The National Hockey League today became the first major league sport in North America to cancel an entire season due to labor issues. Commissioner Gary Bettman announced today that the league officially cancelled the season during an afternoon new conference after the league and the players union were unable to bridge their differences over the instiution of a salary cap. Although significant progress had been made in the 36 hours leading up to today's announcement, the two sides were still quite far apart in basic economics and neither side had even begun to address some of the more fundamental problems plaguing the play of the game itself. We will now all watch a spring and summer of fits and starts of negotiations probably leading nowhere until the calendar turns towards next season. At that point, negotiations will again begin in earnest, but the players will be worse off than they are today and will have a very difficult time accepting that fact.
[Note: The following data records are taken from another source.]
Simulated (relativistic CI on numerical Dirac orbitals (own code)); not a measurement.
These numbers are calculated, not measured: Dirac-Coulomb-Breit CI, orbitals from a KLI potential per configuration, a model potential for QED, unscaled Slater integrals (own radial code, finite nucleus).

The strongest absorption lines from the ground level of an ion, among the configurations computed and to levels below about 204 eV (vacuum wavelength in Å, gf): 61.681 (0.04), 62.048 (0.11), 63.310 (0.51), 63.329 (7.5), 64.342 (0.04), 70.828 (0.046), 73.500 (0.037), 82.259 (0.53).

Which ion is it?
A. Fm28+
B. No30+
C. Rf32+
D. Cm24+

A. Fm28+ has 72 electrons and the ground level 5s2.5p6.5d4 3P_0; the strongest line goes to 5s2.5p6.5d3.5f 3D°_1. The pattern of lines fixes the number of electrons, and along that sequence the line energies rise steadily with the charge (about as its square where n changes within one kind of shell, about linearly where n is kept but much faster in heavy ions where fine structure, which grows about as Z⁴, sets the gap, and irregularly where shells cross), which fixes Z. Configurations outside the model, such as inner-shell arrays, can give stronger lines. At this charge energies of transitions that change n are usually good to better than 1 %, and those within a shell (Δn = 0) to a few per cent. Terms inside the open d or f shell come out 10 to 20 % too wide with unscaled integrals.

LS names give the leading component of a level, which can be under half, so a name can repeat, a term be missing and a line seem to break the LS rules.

Meanwhile, hockey fans will be left with having to find their hockey fix somewhere else. The AHL provides one alternative. Forgetting about hockey and reading a good book or a good blog provides another good alternative. What I suspect that the owners and players will find out next season is that the fans have found a whole host of good alternatives and will not have missed hockey all that much. It will be the unwelcome reality that hockey is not the fourth major league sport after all. In fact, when or if it comes back, it may not even be the fifth. Hockey may find that it ranks in the sports fan's consciousness somewhere behind soccer and ahead of curling. It will not be a pretty sight.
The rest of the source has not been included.